TT speed


When I use a protractor to align the stylus I do the alignment at the inside, and then rotate the platter maybe 20 degree when I move the arm to the outside of the LP, or protractor.

On a linear tracking “arm” it would not need to rotate at all.

At 33-1/3, then 15 minutes would be about 500 rotations. And that 20 degrees would be a delay of 18th of a rotation.

So a 1 kHz tone would be about 0.11 Hz below 1000.
It is not much, but seems kind of interesting... maybe?

128x128holmz

You are connecting two parameters that are not related. The stylus tip does not need to know where it is on the surface of the LP in order to reproduce the frequency accurately. It’s essentially a point in space.

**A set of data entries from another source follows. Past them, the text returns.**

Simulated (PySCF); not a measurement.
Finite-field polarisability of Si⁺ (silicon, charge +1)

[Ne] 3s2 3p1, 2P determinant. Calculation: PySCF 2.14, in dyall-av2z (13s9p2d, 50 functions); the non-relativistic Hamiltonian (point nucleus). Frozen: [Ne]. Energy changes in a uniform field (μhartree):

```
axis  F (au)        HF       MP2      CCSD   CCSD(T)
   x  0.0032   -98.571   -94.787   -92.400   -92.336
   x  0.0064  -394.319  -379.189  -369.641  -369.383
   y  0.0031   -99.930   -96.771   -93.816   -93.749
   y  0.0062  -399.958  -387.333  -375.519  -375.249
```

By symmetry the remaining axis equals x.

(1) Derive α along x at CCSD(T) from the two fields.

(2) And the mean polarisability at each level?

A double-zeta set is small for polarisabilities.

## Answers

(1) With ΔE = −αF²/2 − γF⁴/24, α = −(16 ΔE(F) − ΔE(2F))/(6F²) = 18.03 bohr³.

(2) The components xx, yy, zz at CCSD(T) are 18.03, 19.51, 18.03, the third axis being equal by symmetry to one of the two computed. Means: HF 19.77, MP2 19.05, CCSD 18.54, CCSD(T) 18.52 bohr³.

For any pivoted tonearm, the stylus will describe an arc starting at the outermost grooves and swerving inward to the right of the spindle as it heads toward the lead-out grooves.  When you use a typical 2-point protractor, like the Feickert, you can see this effect, because the protractor is helping you to locate the stylus and cantilever at each of the two null points defined by any of the 3 standard alignment algorithms.  By definition, the stylus tip and cantilever should be parallel to the groove or perpendicular to the center of the spindle, at a null point.  You have to rotate the protractor to set each of the two null points because the tonearm pivot defines one and only one arc upon which the null points have to be set.  Please try to visualize that if my words are insufficient.  Alignment can affect distortion characteristics, but it does NOT affect fundamental frequency.  Because no matter where you are on the arc, the cartridge is reproducing what is encoded in the grooves at that point.  When a test LP with a 1000Hz tone is created, it is done with a lathe that ideally automatically compensates for the changes in groove length (a spiral with an ever diminishing radius, heading toward the lead-out grooves).  Your rotating the protractor is just to locate each of the two null points, has nothing at all to do with speed accuracy.  So long as the platter maintains constant speed, 1000Hz is 1000Hz everywhere on the LP surface.

I think that what he is saying is that the stylus tracks an arc across the record, which means it is at some point slowly moving forward (retarding, in terms of time), then at the top of the arc, it starts to retreat (speeding up).  Both the slowing of time and the speeding up covers the entire side of the record and covers such a small number of degrees of arc (hence small fraction of one cycle of the record) that it has nothing to do with what can be perceived in terms of pitch change or timing.

Larry, You wrote, ...."at some point slowly moving forward (retarding, in terms of time), then at the top of the arc, it starts to retreat (speeding up)"  I think you would agree that although the velocity of the stylus tip does decrease as it moves from the outer grooves toward the inner grooves, just because path length is getting progressively shorter per revolution of the platter, this has zero effect on pitch, assuming a perfectly created test LP and a turntable with perfectly constant speed.

I suppose that since the speed variation from the stylus movement angle is lower than most W&F specs it is not really a concern.

 

I think that what he is saying is that the stylus tracks an arc across the record, which means it is at some point slowly moving forward (retarding, in terms of time), then at the top of the arc, it starts to retreat (speeding up).  Both the slowing of time and the speeding up covers the entire side of the record and covers such a small number of degrees of arc (hence small fraction of one cycle of the record) that it has nothing to do with what can be perceived in terms of pitch change or timing.

^Well put^ sir, that is exactly what I was trying to say.

 

  I think you would agree that although the velocity of the stylus tip does decrease as it moves from the outer grooves toward the inner grooves, just because path length is getting progressively shorter per revolution of the platter, this has zero effect on pitch, assuming a perfectly created test LP and a turntable with perfectly constant speed.

The fact that the cartridge moves some number of degrees of platter rotation, effectively would be the same as running the platter bit faster or slower… assume that the patter was, say, perfect in its speed,

The fact that the platter speed variation is greater than this Mathematical tracing delta makes it somewhat a moot point.